This story is also a mystery of sorts as Dave and Rosy work to find the person behind the shooting and the ranch offers, believing it is not really Crowell who wants the property. The cliff where the only water supply lies in a lake on the Turner ranch is blown to smithereens and the water runs out over the mine of Hammond on down the gulley to the desert floor. And the plot thickens as they find out Hammond wasn't behind either the shooting or the explosion.

And there are more twists and turns as Dave is kidnapped and tortured and made to sign over his half of the ranch to Crowell. But why does somebody want the ranch so bad? I will leave that answer for the reader to find out as Rosy and Dave and Hammond all work together to catch the unknown villain of the story. This was another of Luke Short's fine stories which took my mind away from the daily grind for a couple of hours.

Sunday, June 15, 2014

What a Sale!

What a Sale, yuk! We traveled all the way to Mesa Friday to sell some books ,at least I thought that was why were going over there. We picked out a nice hotel and made reservations for the night as the event would end at 10 PM and I didn't want to drive back that late. Hell, I'm over 80 years old and don't drive much at night any more nor any other time, either.

We signed in at 4:30 like the notice said, and set up the table and chairs, dug out the books and a sign, and an old battery-operated lantern in case we didn't have enough light. At exactly 6 PM we took our places in the l04 degree heat and waited for customers to inquire about the books. About 6:30 PM, I walked down the street to a Pizza parlor and bought a couple slices of pizza and we ate the pizza and drank a giant drink and waited for customers. I yelled at about everyone that passed the table to take a look, uh-huh, about six people so far. Around 7:30 a nice lady stopped and gazed at the books and chatted for a moment before moving on. The heat was cooling down a bit and there was a nice breeze and about 8:30 we started to pack up. A couple minutes later I dug the books out of the box to show a young lady and her son what I had and KaChing, she bought one. So we sat there a few more minutes with no action and I started putting the books back in the box  and another couple stopped to see what I had. KaChing, another sale! So we waited a few more minutes in the half-light before putting them away again. This time nobody answered our call to take a look, so we packed up and I went and got the car. I was told it was fine to double park to load and unload so there I was laboring away putting the table and chairs in the trunk and a city bus stopped, thinking he couldn't get by. I said to myself, "He'll just have to wait while I finish loading up." Another minute or two and we piled into the car and took off. I turned off that street, heading to the hotel and there was a police car following me. I  stopped for a light and the policeman turned the corner and let out a long sigh of relief.

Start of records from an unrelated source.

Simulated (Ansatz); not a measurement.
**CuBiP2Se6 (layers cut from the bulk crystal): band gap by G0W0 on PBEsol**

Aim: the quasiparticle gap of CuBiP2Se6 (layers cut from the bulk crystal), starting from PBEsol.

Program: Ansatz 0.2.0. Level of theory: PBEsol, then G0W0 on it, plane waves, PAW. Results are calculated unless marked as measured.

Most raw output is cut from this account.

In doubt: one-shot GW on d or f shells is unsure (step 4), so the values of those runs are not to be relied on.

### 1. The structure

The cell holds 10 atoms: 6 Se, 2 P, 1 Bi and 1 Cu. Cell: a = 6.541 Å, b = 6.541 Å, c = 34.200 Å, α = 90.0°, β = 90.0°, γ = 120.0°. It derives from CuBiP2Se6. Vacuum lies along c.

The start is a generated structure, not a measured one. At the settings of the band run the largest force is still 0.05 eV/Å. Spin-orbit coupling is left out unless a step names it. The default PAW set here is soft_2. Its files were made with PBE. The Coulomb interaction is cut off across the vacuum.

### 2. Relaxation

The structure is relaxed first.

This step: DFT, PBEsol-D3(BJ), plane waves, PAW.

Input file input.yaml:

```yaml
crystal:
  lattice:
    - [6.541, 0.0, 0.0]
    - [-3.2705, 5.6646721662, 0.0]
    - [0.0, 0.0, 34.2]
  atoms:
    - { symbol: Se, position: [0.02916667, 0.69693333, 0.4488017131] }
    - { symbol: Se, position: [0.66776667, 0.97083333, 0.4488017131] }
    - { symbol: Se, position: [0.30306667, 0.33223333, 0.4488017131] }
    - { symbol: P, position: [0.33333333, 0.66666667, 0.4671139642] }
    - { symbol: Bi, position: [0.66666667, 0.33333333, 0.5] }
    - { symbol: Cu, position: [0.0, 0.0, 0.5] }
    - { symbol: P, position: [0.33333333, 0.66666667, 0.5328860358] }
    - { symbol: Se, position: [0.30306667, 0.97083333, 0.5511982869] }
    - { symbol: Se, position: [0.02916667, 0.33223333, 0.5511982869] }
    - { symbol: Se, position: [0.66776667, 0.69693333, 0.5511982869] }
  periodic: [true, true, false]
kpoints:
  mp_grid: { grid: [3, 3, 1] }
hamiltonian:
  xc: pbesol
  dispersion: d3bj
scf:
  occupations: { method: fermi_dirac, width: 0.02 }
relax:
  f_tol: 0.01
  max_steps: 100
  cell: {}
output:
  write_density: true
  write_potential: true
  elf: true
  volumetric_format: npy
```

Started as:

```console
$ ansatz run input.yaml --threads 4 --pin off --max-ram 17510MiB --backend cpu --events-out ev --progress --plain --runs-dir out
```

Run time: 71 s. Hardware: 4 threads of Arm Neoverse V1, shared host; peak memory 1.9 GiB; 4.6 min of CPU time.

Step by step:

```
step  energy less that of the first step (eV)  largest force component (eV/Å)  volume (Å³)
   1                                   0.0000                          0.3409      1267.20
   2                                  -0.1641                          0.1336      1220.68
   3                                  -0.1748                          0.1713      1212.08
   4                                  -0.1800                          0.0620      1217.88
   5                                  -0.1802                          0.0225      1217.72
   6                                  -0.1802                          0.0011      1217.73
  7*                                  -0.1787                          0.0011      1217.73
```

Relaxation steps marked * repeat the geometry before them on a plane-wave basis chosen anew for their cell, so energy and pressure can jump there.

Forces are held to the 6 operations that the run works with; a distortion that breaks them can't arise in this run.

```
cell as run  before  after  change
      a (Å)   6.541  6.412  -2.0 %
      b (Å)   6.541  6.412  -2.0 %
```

It was Friday the 13th, what did I expect? We fell far short of meeting expenses, and besides almost having a heat stroke, I managed to enjoy the outing anyway.  Maybe I'll try it again next month.  

Thursday, June 12, 2014

Coming Along

I'm proofing the manuscript of Trouble at Sagrado Ranch. My editor, my wife, has proofread it and caught a number of typos and a couple of contextual errors. So, I'm going through it and making the changes and re-proofing the text. After this is done, I will read it again and start thinking about a cover for it that I can use at no cost. I have only about $8 in my book account and I don't think I would get much in the way of cover design for that amount. I hope to add some funds tomorrow night in Mesa at the 2nd Friday Night Out event where I will be signing and selling my novels to all the street walkers, er, er, the wonderful people walking by on the sidewalk and participating in the event.

Have a great weekend!.

Sunday, June 8, 2014

A Modern Cowboy's Unusual Story

Bob Norris was just a rancher in Colorado when one day he received a visit from a fellow named Jackson who wanted to rent six stalls for six elephants. The man was looking to get rid of the baby elephants for $18,000 each.  And that is the basis of this story by Malcolm MacPherson called, The Cowboy and His Elephant. It starts with a discussion of the life and habits of elephants in the wild and when you get through that the author takes up the case of Amy who was the only animal to survive a "cull" in the jungles of Zimbabwe.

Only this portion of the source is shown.